Developers will add more than 1,250 apartments to the downtown market this year and are working on plans to build as many as 8,000 units over the next four years, according to a report by Appraisal Research Counselors, a Chicago real estate consultancy. That would increase the total 44% to roughly 30,250 units.

Condominiums have been the property type of choice for many downtown developers, but some now are turning to apartments as the condo market slows.

The rental market, meanwhile, is surging after a long slump, as an improved job market boosts demand for apartments and thousands of units are converted into condos, shrinking supply. The number of units fell 25% since 1991.

"Supply has gone way down and with the rise in rents and occupancies, a lot of these projects are feasible right now," says Appraisal Research Vice-president Ron DeVries.

After bottoming out at 89.7% in 2002, the downtown rental occupancy rate hit 97.2% at the end of the second quarter, according to Appraisal Research.

With the upper hand over tenants, downtown landlords have nixed concessions like free rent, fueling a 13% increase in effective rents at luxury buildings over the past year.

The timing couldn't be better for a few developers who are close to completing projects, including Chicago-based Golub & Co., which is leasing units at the Streeter, a 481-unit tower at 345 E. Ohio St., and Fifield Cos. of Chicago, which is wrapping up the 450-unit Residences at Left Bank at 300 N. Canal St.

Yet the party is about to get more crowded. Five new buildings accounting for 1,976 units are expected to open in 2008. Dallas-based Lincoln Property Co. and Amli Residential of Chicago each have South Loop projects in the works, and Chicago's Magellan Development Group LLC is working on two East Loop towers with a combined 1,083 units.

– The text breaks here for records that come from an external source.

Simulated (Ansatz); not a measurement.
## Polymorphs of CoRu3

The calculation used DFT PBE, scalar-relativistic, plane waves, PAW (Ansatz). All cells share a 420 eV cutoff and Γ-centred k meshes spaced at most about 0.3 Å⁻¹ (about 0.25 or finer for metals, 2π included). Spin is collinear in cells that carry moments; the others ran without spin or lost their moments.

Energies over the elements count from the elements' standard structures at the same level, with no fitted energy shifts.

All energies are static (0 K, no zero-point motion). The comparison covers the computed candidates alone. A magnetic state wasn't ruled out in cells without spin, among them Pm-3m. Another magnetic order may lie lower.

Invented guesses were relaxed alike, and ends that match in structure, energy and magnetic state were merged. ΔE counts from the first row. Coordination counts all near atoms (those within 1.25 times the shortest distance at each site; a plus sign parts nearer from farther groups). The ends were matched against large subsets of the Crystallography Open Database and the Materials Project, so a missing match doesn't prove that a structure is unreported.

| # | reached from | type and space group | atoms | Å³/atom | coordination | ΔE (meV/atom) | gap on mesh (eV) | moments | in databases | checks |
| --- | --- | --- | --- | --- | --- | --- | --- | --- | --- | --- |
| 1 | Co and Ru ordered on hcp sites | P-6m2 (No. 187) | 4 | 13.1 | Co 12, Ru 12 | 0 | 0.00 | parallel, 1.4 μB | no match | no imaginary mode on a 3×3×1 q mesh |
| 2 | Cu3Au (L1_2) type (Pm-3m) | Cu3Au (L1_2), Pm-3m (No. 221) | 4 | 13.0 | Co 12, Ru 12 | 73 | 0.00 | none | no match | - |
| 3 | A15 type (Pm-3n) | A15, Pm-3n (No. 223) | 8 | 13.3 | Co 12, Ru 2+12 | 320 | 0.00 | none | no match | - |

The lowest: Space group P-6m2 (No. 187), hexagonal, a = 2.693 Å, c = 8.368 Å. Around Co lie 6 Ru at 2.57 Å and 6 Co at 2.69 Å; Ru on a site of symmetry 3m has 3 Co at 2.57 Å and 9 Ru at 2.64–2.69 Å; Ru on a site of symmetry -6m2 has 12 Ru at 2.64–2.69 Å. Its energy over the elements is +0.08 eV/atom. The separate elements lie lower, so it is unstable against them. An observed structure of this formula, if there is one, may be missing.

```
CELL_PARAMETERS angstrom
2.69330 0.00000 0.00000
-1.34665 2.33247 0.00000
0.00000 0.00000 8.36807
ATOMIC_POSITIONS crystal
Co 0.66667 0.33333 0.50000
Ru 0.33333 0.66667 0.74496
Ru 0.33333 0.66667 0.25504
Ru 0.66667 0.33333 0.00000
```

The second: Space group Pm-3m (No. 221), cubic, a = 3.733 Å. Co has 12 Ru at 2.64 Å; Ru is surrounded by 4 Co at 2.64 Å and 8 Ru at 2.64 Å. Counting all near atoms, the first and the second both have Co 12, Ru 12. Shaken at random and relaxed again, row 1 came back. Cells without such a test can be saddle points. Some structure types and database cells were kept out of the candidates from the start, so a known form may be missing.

On top of that, Appraisal Research is tracking projects that could add about 5,562 apartments to the market over the next four years. With a slowing condo market, some condo developers are thinking about selling their sites to firms that build apartments, or even doing it themselves.
The question is whether the exuberance of developers will come back to haunt them when the supply of apartments exceeds demand. Appraisal Research's Mr. DeVries says he's not overly concerned, noting that condo conversions have removed so many apartments from the market that there are actually fewer rental units downtown now than there were 15 years ago.

"I think the market is there to absorb" extra supply, says Matthew Lawton, who sells apartment buildings and lines up financing as senior managing director in the Chicago office of Holliday Fenoglio Fowler L.P. "Will it put a governor on . . . rent growth? Absolutely."